For a Great Workout, Without a Gym Membership, There’s the Memorial Park Fitness Room

Date:

Fitness Center
The Memorial Park Fitness Room offers a scaled-down workout gym for a daily fee. It’s the only public fitness center in the greater Los Angeles area. All photos : Saul Rubin

When Santa Monica’s Annenberg Community Beach House opened in 2009, among the many amenities offered to the public was a fitness center with a variety of exercise equipment.

The thinking was that Annenberg visitors would engage in strenuous bench presses and abdominal crunches while taking in the stunning ocean views.

Well, that wasn’t the case. The public certainly savored Annenberg’s ocean setting, but they didn’t care for pumping any iron while doing it.

Annenberg’s loss turned out to be Memorial Park’s gain.

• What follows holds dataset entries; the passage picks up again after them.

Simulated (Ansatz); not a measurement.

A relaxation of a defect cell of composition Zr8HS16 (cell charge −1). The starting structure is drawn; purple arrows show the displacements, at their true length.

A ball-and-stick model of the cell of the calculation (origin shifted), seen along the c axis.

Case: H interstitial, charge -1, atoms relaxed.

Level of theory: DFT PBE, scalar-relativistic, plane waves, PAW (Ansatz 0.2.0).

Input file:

About five years ago all of Annenberg’s premium gym equipment was moved inland to a side room at Memorial Park to create Santa Monica’s only public fitness center, with much more positive results.

Diaz
Robert Diaz likes to drop by the Memorial Park Fitness Room on his lunch break to get in a regular workout.

Memorial Park’s Fitness Room, while not overrun by gym rats, is certainly getting much more of a workout in its current location than it ever did by the beach.

The low-key exercise room offers everything you might find at a commercial gym, including treadmills, weight machines, elliptical trainers, stationary bikes, free weights, and a small stretching area toward the back.

And no membership is required.

“We don’t have any of that. You can just pay as you go,” says Danny Price, Memorial Park’s supervisor. “If you don’t come for three months, you don’t feel bad about it, because you don’t have a contract.”

If you really want, you can sign up for a four-week pass, which costs $24 for residents and $32 for non-residents. But most users, Price says, opt for the daily use fee, which amounts to $3 for residents and $4 for nonresidents.

Price says this is the only public fitness center he knows of in the Los Angeles region.

There’s no blaring workout music. No tank-top posers flashing their biceps. In fact, on a recent weekday afternoon, the room is pretty much empty, except for a handful of users quietly going about their exercise routines.

Among them is Robert Diaz, a car mechanic who works a block away and often comes here on his lunch break. It’s what he does instead of eating lunch.

“The rates are great. There’s not a lot of people. They don’t have a lot of equipment but you don’t need much if you know what you’re doing,” he says.

And if you don’t know what you’re doing, that’s not a problem either, Price says. That’s because the city offers group fitness classes at the center that introduce people to using the equipment and developing their own workout regimens. Then they can return on their own. Or not.

Moore
Michael Moore stops by a few times a week at the Memorial Park Fitness Room and appreciates that he doesn’t have to wait to use all the workout equipment as he did at crowded commercial gyms.

On the city’s Community and Cultural Services’ website, the fitness room is promoted as an “easy-going gym experience with top notch equipment.”

That’s certainly the appeal for regular users such as Michael Moore, who comes here about three times a week. He’s a former member of a commercial gym where it was “always very crowded,” he says. “Here I can get in a good workout without having to wait a long time.”

Price says that the fitness center draws people from the surrounding neighborhood, including workers at local businesses. The busiest times are around lunch and early in the evening after work hours.

“We would love to see more people using it,” he said.

If you want give it a try, the fitness room is open from noon to 9 p.m. Monday through Friday, and from noon to 7 p.m. on weekends. Users must be at least 16 years of age. The gym is located at 1401 Olympic Boulevard. The office number is 310-458-8237.

Saul Rubin
Saul Rubin
Saul Rubin is a professional journalist, travel author and media professor who has worked in Sana Monica for a quarter of a century. Saul was a reporter for the Santa Monica Outlook before helping to found the Santa Monica Lookout. He is currently the senior journalism professor at Santa Monica College where he teaches introductory news writing and multimedia story production. He is also the advisor to the student media operation, The Corsair.

Share post:

More like this
Related

City Council Authorizes moving forward with affordable housing on city-owned Wilshire lots

The following is a press release from the City...

E-bike Incentive Launch a “Mess”?

This article also appears at Streetsblog."A disaster," "fucking mess,"...

Negrete Announces “Mocha with the Mayor” Event to Meet with the Public on Monday

Mayor Lana Negrete announced with a video on Instagram...

New Council Moves to Cap Gifts at $100 for Councilmembers

At Tuesday’s meeting, the City Council quickly and unanimously...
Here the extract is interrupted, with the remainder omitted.